Missed a step? I’m still younger than Roger Moore was in A View to a Kill.
First, contrary to advance word, Skyfall is definitely not the best Bond movie ever. Yet, it is a game changer with some eye-popping moments never seen in a 007 film before so it’s definitely worth seeing for both fans and non-fans. (Incidentally, that little top 10 list I made yesterday? Chuck #10 and replace A View to a Kill with this flick.)
But, there is absolutely no way to have a frank discussion without spoilers so be warned. Turn back now if you haven’t seen it.
Let’s start with the negatives.
Inexplicably, they kill off Judi Dench as M. Unless she, as an actress, wanted to retire, that decision is completely ludicrous. Only she can pull off an Alfred Tennyson poem in the middle of a government hearing in an action movie. Ralph Fiennes is introduced as a bureaucrat monitoring M and by the end of Skyfall, he has taken her place behind the desk handing Bond confidential files. And the problem is, his character is nowhere near as compelling as Dench’s.

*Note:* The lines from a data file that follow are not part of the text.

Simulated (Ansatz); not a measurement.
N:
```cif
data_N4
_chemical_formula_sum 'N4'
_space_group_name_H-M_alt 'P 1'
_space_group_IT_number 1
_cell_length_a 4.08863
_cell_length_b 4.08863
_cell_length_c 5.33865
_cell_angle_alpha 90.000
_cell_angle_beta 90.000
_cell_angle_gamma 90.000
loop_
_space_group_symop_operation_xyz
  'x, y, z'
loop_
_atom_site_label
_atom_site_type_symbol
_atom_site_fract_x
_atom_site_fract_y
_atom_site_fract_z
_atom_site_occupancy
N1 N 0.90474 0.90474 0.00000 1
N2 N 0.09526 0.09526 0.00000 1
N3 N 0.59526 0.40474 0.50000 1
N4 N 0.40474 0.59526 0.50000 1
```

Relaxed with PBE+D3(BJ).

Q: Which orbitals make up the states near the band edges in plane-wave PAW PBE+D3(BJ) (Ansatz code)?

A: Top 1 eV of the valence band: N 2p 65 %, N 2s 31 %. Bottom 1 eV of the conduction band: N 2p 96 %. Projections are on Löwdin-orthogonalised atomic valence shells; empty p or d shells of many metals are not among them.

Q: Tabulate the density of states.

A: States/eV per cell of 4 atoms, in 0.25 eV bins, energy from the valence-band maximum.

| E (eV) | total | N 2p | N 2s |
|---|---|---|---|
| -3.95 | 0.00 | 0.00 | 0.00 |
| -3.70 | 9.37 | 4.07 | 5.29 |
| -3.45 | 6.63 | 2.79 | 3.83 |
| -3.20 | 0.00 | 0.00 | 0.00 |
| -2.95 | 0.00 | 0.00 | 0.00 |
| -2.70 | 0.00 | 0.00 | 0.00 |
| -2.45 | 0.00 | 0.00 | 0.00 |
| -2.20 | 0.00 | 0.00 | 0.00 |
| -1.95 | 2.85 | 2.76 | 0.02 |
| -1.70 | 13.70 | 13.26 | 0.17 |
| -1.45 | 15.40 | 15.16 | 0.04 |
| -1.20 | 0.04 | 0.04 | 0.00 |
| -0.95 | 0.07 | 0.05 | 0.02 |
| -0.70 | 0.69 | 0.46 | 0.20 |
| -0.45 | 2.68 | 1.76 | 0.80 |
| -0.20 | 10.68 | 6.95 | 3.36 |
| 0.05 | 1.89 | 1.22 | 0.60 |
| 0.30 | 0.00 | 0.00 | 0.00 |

On the road to retirement.
In fact, there’s a lot of the sense that they are bringing in the new and tossing out the old in Skyfall. Much is made that 007 has “missed a step” and needs to be put out to pasture and M must retire. Didn’t they just reboot the bloody series a few years ago? If that’s the case, why not just hire Henry Cavill and start the whole thing over again. Again.
Director Sam Mendes (The Road to Perdition, American Beauty) finally dumps The Bourne Identity mimicking tone and while refreshing with some just plain jaw-dropping, sumptuous cinematography by Roger Deakins (The Shawshank Redemption), somehow it doesn’t work. Even though the most exciting action sequences: the opening train destruction in Turkey, the train destruction in London, a fistfight outlined in blue neon, the shootout in a courtroom, a helicopter crashing into an old manor at the climax… Everything seems to fall flat. There’s no punctuation to the violence. And when Bond and Silva finally have their final confrontation, it isn’t the competitive match we expect. At times, the pacing seems more like the recent Alex Cross, not a Bond movie.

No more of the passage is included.